The man, along with 25 other motorists, was arrested for drink driving in an islandwide Traffic Police operation that started close to midnight on Friday and went on till dawn.
In the 71/2-hour operation, 99 people were asked to take the breathalyser test. Of the 26 who failed, 24 were men and two were women. They were between 25 and 45 years old. Nine persons were also issued summons for speeding.
The operation, which had road blocks up at at least three locations - Whitley Road, Maxwell Road and Nicoll Highway - came at a time when drink driving has been hogging the spotlight.
Arrests have gone up by 27 per cent since 2004, from 2,929 cases to 3,733 cases last year. In the first nine months of this year, 11 people died because of drink driving. Last year's fatality was 25.
The police arrested 920 people for drink driving in the first quarter of this year, a 22 per cent increase from the same period last year.

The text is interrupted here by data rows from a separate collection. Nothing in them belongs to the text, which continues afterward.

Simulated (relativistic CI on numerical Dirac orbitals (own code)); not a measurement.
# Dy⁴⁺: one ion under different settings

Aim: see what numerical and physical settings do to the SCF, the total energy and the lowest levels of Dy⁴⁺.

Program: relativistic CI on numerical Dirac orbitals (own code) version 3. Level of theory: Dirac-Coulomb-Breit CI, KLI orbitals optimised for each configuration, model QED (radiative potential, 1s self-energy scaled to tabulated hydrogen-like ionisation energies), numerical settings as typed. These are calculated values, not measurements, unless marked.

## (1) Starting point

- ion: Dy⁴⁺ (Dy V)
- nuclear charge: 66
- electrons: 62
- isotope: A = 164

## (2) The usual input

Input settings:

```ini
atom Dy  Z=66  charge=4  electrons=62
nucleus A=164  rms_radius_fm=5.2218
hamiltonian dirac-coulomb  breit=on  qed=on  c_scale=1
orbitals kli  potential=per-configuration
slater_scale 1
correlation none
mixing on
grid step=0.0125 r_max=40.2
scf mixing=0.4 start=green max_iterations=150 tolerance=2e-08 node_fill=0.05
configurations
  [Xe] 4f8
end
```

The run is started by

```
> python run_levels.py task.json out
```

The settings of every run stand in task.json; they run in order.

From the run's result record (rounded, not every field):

Anyone caught drunk behind the wheel for the first time can be fined up to $5,000 or jailed for up to six months.
The legal limit is 35 micrograms of alcohol per 100 millilitres of breath, or more than 80 milligrams of alcohol per 100 millilitres of blood. That works out to no more than two glasses of alcoholic drinks.
At the various road blocks, taxis were routinely waved through, but some cars were stopped.
'Sir, where did you come from?' 'Where are you going?' were the usual questions an officer asked while placing a device close to the driver's mouth.
If the gauge registered that the driver had alcohol on his breath, he was asked to pull over to take a breathalyser test.
At Nicoll Highway, a foreigner driving a leased SUV failed the test.
An officer suggested he could call a friend to come and pick up his car instead of having it towed to the police station.
'At 3.30 in the morning? I don't think so,' he said calmly before being whisked away in a police car.